The command and control entity 506 may train the models used in the device. This is typically a computationally intensive task, even though the resulting student model may be efficiently described, so it may be efficient for the development of the algorithm to be performed in the cloud, where it can be anticipated that significant energy and computing resource is available.
In one implementation, once the algorithms have been developed in the cloud, the command and control entity can automatically form a corresponding model and cause it to be transmitted from the computer 505 to the relevant device 501. In this example, the optimal student model is implemented at the device 501 by processor 502.
Therefore, the machine learning mechanism described herein may be deployed in multiple ways, for example in the cloud, or alternatively in dedicated hardware. As indicated above, the cloud facility could perform training to develop new algorithms or refine existing ones. Depending on the compute capability near to the data corpus, the training could either be undertaken close to the source data, or could be undertaken in the cloud, e.g. using an inference engine. The method may also be implemented in a dedicated piece of hardware, or in the cloud.
The method described herein may allow for superior performance on desired tasks and has the flexibility to automatically adapt to different requirements (for example optimizing for FLOPS or memory usage). There is no need for a human expert when forming the student model.
The method has a much higher sample efficiency than prior methods. For example, in some implementations, 20× less samples are needed than in prior techniques. The method is capable of performing true multi-objective optimization (instead of a simple weighted sum). The method also has the capability of dealing with large capacity gaps through the use of teaching assistants.
The applicant hereby discloses in isolation each individual feature described herein and any combination of two or more such features, to the extent that such features or combinations are capable of being carried out based on the present specification as a whole in the light of the common general knowledge of a person skilled in the art, irrespective of whether such features or combinations of features solve any problems disclosed herein, and without limitation to the scope of the claims. The applicant indicates that aspects of the present invention may consist of any such individual feature or combination of features. In view of the foregoing description it will be evident to a person skilled in the art that various modifications may be made within the scope of the invention.

Claims

1. A machine learning mechanism implemented by one or more computers (506), the mechanism having access to a base neural network (104, 301, 302) and being configured to determine a simplified neural network (105, 303) by iteratively performing the following set of steps:

forming (201) sample data by sampling the architecture of a current candidate neural network;

selecting (202), in dependence on the sample data, an architecture for a second candidate neural network;

forming (203) a trained candidate neural network by training the second candidate neural network, wherein the training of the second candidate neural network comprises applying feedback to the second candidate neural network in dependence on a comparison of the behaviours of the second candidate neural network and the base neural network (104, 301, 302); and

adopting (204) the trained candidate neural network as the current candidate neural network for a subsequent iteration of the set of steps.

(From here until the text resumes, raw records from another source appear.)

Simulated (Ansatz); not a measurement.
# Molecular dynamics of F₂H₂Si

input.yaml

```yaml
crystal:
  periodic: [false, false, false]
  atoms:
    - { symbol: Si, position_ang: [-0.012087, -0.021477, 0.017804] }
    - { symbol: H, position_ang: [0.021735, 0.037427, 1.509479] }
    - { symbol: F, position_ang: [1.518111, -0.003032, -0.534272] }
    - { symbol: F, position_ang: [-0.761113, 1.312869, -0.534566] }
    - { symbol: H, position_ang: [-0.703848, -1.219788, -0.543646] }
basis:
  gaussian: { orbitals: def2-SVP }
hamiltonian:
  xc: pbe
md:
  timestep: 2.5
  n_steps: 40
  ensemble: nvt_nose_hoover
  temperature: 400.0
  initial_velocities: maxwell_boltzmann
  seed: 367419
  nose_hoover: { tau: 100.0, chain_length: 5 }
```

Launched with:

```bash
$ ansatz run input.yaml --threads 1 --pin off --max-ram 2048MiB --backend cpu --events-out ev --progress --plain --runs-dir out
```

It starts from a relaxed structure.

2. A machine learning mechanism as claimed in claim 1, comprising, after multiple iterations of the said set of steps, outputting the current candidate neural network as the simplified neural network (105, 303).

3. A machine learning mechanism as claimed in claim 1, wherein the simplified neural network (105, 303) has a smaller capacity and/or is less computationally intensive to implement than the base neural network (104, 301, 302).

4. A machine learning mechanism as claimed in claim 1, wherein the step of selecting an architecture for the second candidate neural network is performed by Bayesian optimisation.

5. A machine learning mechanism as claimed in claim 4, wherein the step of selecting an architecture for the second candidate neural network is performed by multi-objective Bayesian optimisation.

6. A machine learning mechanism as claimed in claim 4, wherein the step of selecting an architecture for the second candidate neural network is performed by Bayesian optimisation having one or more objectives, wherein at least one of said objectives refers to one or more of (i) improved classification accuracy of the second candidate neural network and (ii) reduced computational intensiveness of the second candidate neural network.

7. A machine learning mechanism as claimed in claim 1, wherein the sample data is formed by sampling the current candidate neural network according to a predetermined acquisition function.

8. A machine learning mechanism as claimed in claim 1, wherein the step of selecting an architecture for a second candidate neural network is performed by optimisation over a stochastic graph of network architectures (102).

9. A machine learning mechanism as claimed in claim 1, wherein the step of forming the trained candidate neural network comprises causing the second candidate neural network to perform a plurality of tasks, causing the base neural network to perform the plurality of tasks, and modifying the second candidate neural network in dependence on a variance between the performances of the second candidate neural network and the base neural network in performing the tasks.

10. A machine learning mechanism as claimed in claim 1, wherein the mechanism has access to a trained neural network (301) and is configured to determine the base neural network (302) by iteratively performing the following set of steps:

forming (404) sample data by sampling the architecture of a current candidate base neural network;

selecting (402), in dependence on the sample data, an architecture for a second candidate base neural network;

forming (403) a trained candidate base neural network by training the second candidate base neural network, wherein the training of the second candidate base neural network comprises applying feedback to the second candidate base neural network in dependence on a comparison of the behaviours of the second candidate base neural network and the trained neural network (301); and

adopting (404) the trained candidate base neural network as the current candidate base neural network for a subsequent iteration of the set of steps; and

after multiple iterations of those steps, adopting (405) the current candidate base neural network as the base neural network (302).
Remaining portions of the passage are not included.